This blog post, created on Saturday morning, too more than three hours to prepare.

The Streak

Today’s blog post marks a totally insane, irrational, illogical, preposterous, absurd, completely ridiculous, unfathomable, silly, incomprehensible, what’s wrong with this guy?, makes-no-sense, 283 days in a row with a new educational blog post. There should be no end in sight until my big South America trip next fall. Or not… As always-–and folks have been doing a really great job recently–-please remember to use our B&H links for your major gear purchases. For best results use one of our many product-specific links; after clicking on one of those you can continue shopping with all subsequent purchases invisibly tracked to BAA. Your doing so is always greatly appreciated. Please remember: web orders only. And please remember also that if you are shopping for items that we carry in the new BAA Online Store (as noted in red at the close of this post below) we would appreciate your business.


Image #1: Out of focus juvenile Short-billed Dowitcher


Many would ask, How could the dowitcher image above, with AF Surround, be so out of focus when you are using the best gear, including the vaunted 1DX Mark II?

That’s an easy one: 100% operator error. I had been photographing an interesting group of gulls out in the middle of the pond; the focus was at about 200 yards. When I saw the dowitcher pause and pose uncharacteristically for 2 seconds, I swung the lens to the bird, half pressed the shutter button–I was using shutter button AF on the feeding shorebirds–and immediately fired off two out of focus frames. Then the bird resumed feeding.

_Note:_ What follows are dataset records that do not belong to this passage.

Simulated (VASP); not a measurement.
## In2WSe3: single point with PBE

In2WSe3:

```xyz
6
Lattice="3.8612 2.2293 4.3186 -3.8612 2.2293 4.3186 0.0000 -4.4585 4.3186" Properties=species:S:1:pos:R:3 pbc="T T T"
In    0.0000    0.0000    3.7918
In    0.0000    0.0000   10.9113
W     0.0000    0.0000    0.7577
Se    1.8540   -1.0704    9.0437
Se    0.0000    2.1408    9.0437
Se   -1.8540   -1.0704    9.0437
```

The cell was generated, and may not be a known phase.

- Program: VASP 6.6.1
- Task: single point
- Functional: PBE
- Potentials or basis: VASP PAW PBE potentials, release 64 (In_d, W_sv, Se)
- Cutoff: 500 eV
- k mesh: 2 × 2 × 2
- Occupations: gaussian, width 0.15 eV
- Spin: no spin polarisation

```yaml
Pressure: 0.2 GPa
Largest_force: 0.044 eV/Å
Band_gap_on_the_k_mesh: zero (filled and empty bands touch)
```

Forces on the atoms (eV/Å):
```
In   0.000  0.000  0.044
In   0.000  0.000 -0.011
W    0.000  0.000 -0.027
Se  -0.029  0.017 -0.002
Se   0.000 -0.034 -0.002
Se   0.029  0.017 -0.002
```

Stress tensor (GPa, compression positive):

Once I was done with the distant gulls, I should have pre-focused on a nearby bird. I could have done that either manually by turning the focus ring or automatically by half-pressing the shutter button. The fact that it was a cloudy, low contrast day also factored in the AF failure. AF has a lot more trouble picking up the subject in low contrast situations. Lastly, initial focusing acquisition with the 2X TC which robs the AF system of 2 stops of light, is always a bit slower than with the 1.4X TC, and a lot slower than with the prime lens alone.

Please do not forget that I made many dozens of sharp shorebird images with the 600II/2XIII/1DX Mark II combo during my two mornings of photography at Jamaica Bay Wildlife Refuge (including the fabulous dowitcher image in the Two Huge EOS-1DX Mark II Advantages… blog post here.

The Facts

On average I delete 80 to 90% of the images that I create. Of those rejects, 70-80% are deleted because the images are not sharp. On average probably a third of those are due to motion blur, a third due to operator error, and a third due to the AF system not quite performing up to par. In general, half of those in the latter group are in part due to operator error… That means that about half of the unsharp images that I create are clearly due to operator error.

With motion blurred images, sharp focus will have been attained properly but the shutter speed was not high enough to freeze the movement of the bird, often the bird’s head while feeding. Operator error often involves the failure to either get the AF sensor on the bird’s face or head or the failure to select the proper AF point for the pose at a given moment. Both of these problems combined led to my deleting many hundreds of unsharp images from my two mornings with the shorebirds at the East Pond.

Many folks were incredulous when they saw my completely out of focus begging Common Tern chick in the Pro versus Amateur: Failed (look in the mirror) and Nailed. blog pose here. Most folks blame their gear for grossly out of focus images. I look in the mirror…

Please understand fully that the purpose of this blog post is to explain rather than to complain…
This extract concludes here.